Amalgamated Transit Union v. Toledo Area Reg'l Transit Auth.
Decision Date | 11 December 2020 |
Docket Number | No. L-19-1197,L-19-1197 |
Citation | 164 N.E.3d 569 |
Parties | AMALGAMATED TRANSIT UNION, AFL-CIO, LOCAL 697, Appellee v. TOLEDO AREA REGIONAL TRANSIT AUTHORITY, Appellant |
Court | Ohio Court of Appeals |
Joseph S. Pass, for appellee.
Joseph C. Devine and Ryan A. Cates, Columbus, for appellant.
DECISION AND JUDGMENT
{¶ 1} This is an appeal from a judgment of the Lucas County Court of Common Pleas in favor of appellee after a bench trial. For the reasons set forth below, this court reverses the judgment of the trial court.
{¶ 2} This is the ninth year of litigation of this matter and the third appeal to emanate from that litigation. On November 14, 2011, plaintiff-appellee Amalgamated Transit Union, AFL-CIO, Local 697 ("ATU") filed an "Application/Petition to Compel Enforcement of Arbitration Agreement" against defendant-appellant Toledo Area Regional Transit Authority ("TARTA") after the 2009 collective bargaining agreement ("CBA") between the parties expired, and they could not agree on a successor CBA. In the first appeal, this court reversed the trial court's order dismissing ATU's petition for lack of subject-matter jurisdiction. Amalgamated Transit Union, AFL-CIO, Local 697 v. Toledo Area Regional Transit Auth. , 2013-Ohio-4412, 2 N.E.3d 289 (6th Dist.). In the second appeal, this court vacated the trial court's July 31, 2017 bench trial judgment granting ATU's petition and remanded for separate findings of fact and conclusions of law. Amalgamated Transit Union, AFL-CIO, Local 697 v. Toledo Area Regional Transit Auth. , 6th Dist. Lucas No. L-17-1217, 2018-Ohio-2867, 2018 WL 3492777. This third appeal responds to the trial court's August 9, 2019 journalized "Opinion and Judgment Entry on Remand Bench Trial Findings of Fact and Conclusions of Law," again granting ATU's petition.1
{¶ 3} TARTA timely filed this notice of appeal setting forth three assignments of error.

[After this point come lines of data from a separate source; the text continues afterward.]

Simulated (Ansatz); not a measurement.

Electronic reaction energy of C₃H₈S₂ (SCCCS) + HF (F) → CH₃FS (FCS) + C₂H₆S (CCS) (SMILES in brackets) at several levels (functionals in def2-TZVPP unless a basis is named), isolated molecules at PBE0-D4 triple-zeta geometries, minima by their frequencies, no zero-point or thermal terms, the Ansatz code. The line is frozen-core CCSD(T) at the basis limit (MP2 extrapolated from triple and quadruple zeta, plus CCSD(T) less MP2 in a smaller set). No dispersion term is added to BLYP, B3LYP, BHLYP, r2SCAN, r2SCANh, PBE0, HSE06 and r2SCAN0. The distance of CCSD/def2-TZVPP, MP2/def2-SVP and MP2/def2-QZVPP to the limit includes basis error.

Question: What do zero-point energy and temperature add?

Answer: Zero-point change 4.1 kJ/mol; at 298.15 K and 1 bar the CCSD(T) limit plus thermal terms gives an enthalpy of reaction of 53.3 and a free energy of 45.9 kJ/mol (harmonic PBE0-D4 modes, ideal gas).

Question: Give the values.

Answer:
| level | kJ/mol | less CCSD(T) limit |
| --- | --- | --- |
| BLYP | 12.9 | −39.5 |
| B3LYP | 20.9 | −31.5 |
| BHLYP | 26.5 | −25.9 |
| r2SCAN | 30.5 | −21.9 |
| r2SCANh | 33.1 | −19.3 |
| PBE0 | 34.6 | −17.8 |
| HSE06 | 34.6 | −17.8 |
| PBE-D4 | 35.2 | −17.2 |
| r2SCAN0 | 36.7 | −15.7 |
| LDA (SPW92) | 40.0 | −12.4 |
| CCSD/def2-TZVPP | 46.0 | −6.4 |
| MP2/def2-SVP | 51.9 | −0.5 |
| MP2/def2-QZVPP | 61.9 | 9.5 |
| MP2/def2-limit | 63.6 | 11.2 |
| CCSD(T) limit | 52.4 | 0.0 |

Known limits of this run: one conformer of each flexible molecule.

{¶ 4} We will address TARTA's second assignment of error first.
{¶ 5} TARTA argues for its second assignment of error that the trial court erred as a matter of law in finding that Ohio courts favor binding interest arbitration, rather than fact-finding, to resolve an impasse for a successor, public-sector CBA. TARTA further argues Ohio's public policy stated in R.C. 4117.14 favors fact-finding for an impasse for a successor CBA between a public employer and a non-safety forces union. One exception is where there is a clear and unambiguous mutually agreed upon dispute settlement procedure (a "MAD"), and TARTA argues the limited-purpose protective arrangements agreement under the Urban Mass Transportation Act of 1964, as amended ("UMTA"), sometimes called a "Section 13(c) Agreement," is not a MAD.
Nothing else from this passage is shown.